When you make a test harder..

Back in 1973 there was an astronomical increase in beef prices. The farmers' joke was that an agricultural expert was trying to explain to a Congressman how long it would take to get more beef on the market. Congress then looked at the supply chain and then passed a law to shorten the bovine gestation period to six weeks.

Sadly enough, that's about as much intelligence as the "more accountability, less money" folks apply when they try to improve processes without understanding how education works.
 
I didn't mean to imply that "more accountability, less money" is an inherently stupid position -- just that it is often stupidly applied.

By the way, I worked in the LISD for a while and the district has administration with guts and weeds out bad teachers. Certainly the problem children know their rights and it's tough in some schools. That's why I love charter schools in urban areas. Teachers and administrators have great authority. "Your children were chosen because of their exceptional potential. However they are not applying themselves or are disrputive to other learners, were abusive of a teacher or fellow student -- so get the hell out and go back to public schools.
 
"In other words, they'll do better if they're held to the same standards as any normal employee. Furthermore, a kid is going to study harder if there's order around him, and he's going to behave better if there are real consequences to fear if he doesn't."

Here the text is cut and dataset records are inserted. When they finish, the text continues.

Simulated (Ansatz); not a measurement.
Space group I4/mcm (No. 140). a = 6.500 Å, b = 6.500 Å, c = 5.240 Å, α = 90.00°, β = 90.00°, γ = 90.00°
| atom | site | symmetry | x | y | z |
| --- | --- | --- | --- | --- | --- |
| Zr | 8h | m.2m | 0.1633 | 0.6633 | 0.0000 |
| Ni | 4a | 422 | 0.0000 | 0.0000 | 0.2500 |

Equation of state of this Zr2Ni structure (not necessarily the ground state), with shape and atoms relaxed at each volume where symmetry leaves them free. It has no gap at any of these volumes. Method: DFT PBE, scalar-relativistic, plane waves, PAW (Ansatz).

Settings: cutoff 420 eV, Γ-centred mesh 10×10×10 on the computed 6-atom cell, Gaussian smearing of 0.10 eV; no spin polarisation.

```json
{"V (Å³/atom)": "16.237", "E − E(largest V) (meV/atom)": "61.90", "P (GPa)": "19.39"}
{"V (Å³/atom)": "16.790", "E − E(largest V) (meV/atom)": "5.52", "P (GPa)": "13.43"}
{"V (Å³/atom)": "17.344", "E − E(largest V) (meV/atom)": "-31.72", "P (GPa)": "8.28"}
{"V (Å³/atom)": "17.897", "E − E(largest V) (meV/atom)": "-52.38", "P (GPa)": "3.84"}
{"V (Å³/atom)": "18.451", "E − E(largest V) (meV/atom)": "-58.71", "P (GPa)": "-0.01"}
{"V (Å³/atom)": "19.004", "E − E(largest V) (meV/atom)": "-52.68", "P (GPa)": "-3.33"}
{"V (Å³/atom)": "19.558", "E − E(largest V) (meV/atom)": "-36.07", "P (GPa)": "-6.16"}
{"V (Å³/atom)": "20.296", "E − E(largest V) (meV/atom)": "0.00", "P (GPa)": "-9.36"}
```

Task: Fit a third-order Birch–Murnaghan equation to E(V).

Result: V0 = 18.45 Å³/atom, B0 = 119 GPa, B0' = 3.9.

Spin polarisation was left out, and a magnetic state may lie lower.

While it's impossible to deny the "theory" behind this, it just isn't true in practice. Especially in Texas.

Students: no longer believe in consequences. But it's not because of the schools... it starts much younger than that.

Teachers: we don't have unions here. As a teacher, I've seen plenty of crappy teachers get fired. Progress in education is stifled by the state and by parents, foremost. We need to alter/abandon the German style of grade school and start over, but it would be quite costly and require that parents not ship their kids off to be babysat every day.
 
Again, you are lumping the State of Texas together. As Crock pointed out, each school district is different. The bad school districts in the state just happen to be the biggest. Look at the best school districts in the state, they could compete nationally and I would even throw them into the international competitions.

When you have the new Dallas Superintendent hire his Communications directlor, 31, at $150,000/year after she was making $50,000/year and nobody else was interviewed, you know you have a major problem. It starts at the top and the DISD just does not get it. Why would any parent with children move into Dallas county and the DISD?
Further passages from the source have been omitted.